Can you briefly give me the overview from the MENA Energy Investment Outlook. What were the major findings?

From the MENA Energy Investment Outlook perspective, we’ve seen more or less the same trends here that we see globally. I mean, we are facing an unprecedented crisis. It is normal that we see cuts in investments. What is different this time is the cuts, compared to previous downturns, started much earlier. They have started as early as 2020.

    In previous downturns, you would likely see the cuts in CapEx starting the following year. We have seen companies start with cuts in investments globally, but there are some different trends between the MENA region and the rest of the world. No vertical in the energy industry was left apart and it is quite unprecedented. I mean, you see 20%, 30%, or even 40% reductions in CapEx among IOCs, NOCs, industrials and utilities.

One of the key highlights, I think, that we have seen in the MENA region compared to other regions is that we have seen a positive story as far as gas is concerned. The gas sector is the only sector where we saw an increase of $28 billion of potential investments over the next five years.

The other positive news in the MENA region is among the committed and planned investments that we have seen, and these investments are driven by AA-rated countries and strong countries, for example you have Saudi Arabia’s gas programme which is still continuing, Saudi Arabia’s power programme is still continuing. That is roughly $40 billion each. The UAE oil capacity programme is ongoing. That is more than $45 billion that we are assuming over the next five years.

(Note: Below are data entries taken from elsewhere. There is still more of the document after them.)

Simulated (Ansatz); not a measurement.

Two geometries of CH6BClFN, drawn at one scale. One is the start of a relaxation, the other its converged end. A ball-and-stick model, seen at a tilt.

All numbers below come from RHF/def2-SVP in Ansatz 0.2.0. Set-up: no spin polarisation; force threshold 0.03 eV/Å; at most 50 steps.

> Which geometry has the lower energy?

In Egypt, we have seen continuation of the petrochemicals monetisation drive, and the power modernisation program, and that is also more than $30 billion to $35 billion over the next five years that will be channeled in those two sectors.

The three major countries where you will see the highest planned and committed investments are Saudi Arabia, the UAE and Egypt, and we are seeing more than $60 billion that should be injected in the energy sectors, respectively, over the next five years. There are some some good stories to tell when it comes to energy investments in the MENA region, despite the cuts given the unprecedented crisis that we have faced in 2020.

When do you expect the industry to start to see a recovery in oil prices and in oil and gas investments?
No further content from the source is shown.